The 54-year-old had been found to be living in squalid conditions in her own home, largely confined to a cane chair, while under the care of the National Disability Insurance Scheme and an Adelaide agency, Integrity Care SA.
Despite Smith’s death on April 6 2020, the agency 10 days later applied to the State Government for a working with vulnerable people screening for Smith’s carer Rosa Maria Maione – which was granted.
Integrity Care SA also failed to tell the NDIS about the death of the client it was paid to care for, despite a requirement to do so within 24 hours.
The NDIS Quality and Safeguards Commission investigated the case and later revoked the agency’s registration and issued a banning order against it.
In March this year, Smith’s carer Maione was sentenced to five years in prison for manslaughter.
Months after Smith’s death, SA Police revealed $35,000 worth of jewellery and two fridges were missing from the home.
Police also found a car registered in Smith’s name racked up $2000 in traffic fines even though she couldn’t drive.
Detective Superintendent Des Bray said this morning that police “have our own belief as to what happened with some of that, but there isn’t proof to progress any charges”.
He said an investigation into the thefts had ended.
“It would have been nice to have a result, but I think if you look at the end game it’s far better that those responsible for Annie’s care are held accountable for what they did or didn’t do,” he said.
“I am very, very happy with the results today.”
Bray said alongside the 94 calls to CrimeStoppers, police also received assistance from Integrity Care SA employees during its investigation.
He said there were “good carers who were employed by Integrity Care and who would have had no knowledge of what was occurring”.
“I would expect that there was a lot of carers working for Integrity Care who would have been horrified,” he said.
“We’re grateful for those people and realistically we’ve had a lot of cooperation from a lot of people in this case.”
Police say they will take about three months to finalise the brief of evidence against those charged.
Bray said police were not expecting to lay further charges on anyone at Integrity Care SA, but added: “We’ll see what happens over the next few months”.

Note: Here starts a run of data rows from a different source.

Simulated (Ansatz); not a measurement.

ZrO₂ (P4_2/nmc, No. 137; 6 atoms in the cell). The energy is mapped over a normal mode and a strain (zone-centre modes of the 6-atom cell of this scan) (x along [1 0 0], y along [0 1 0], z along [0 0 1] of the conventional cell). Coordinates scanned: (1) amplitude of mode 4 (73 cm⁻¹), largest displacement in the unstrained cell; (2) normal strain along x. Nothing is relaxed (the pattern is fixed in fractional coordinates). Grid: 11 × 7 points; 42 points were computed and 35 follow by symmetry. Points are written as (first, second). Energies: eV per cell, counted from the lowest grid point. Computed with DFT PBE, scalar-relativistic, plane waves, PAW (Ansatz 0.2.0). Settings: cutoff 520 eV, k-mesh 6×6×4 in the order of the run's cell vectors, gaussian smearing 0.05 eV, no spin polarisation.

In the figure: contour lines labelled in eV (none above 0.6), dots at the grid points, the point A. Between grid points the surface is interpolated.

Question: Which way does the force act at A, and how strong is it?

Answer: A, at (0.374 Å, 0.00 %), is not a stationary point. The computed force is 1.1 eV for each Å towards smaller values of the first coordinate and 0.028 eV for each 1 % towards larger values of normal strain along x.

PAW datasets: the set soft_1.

Safe Work SA executive director Martyn Campbell said he was “100 per cent confident that we’ve done a really thorough, diligent and quality investigation”.
“I’ll be honest and say that it’s no secret that that wasn’t the case five or six years ago, but we are a very different organisation now to what we were then,” he said.
“(We’re) very confident that we did as much as we can to give the family some closure.”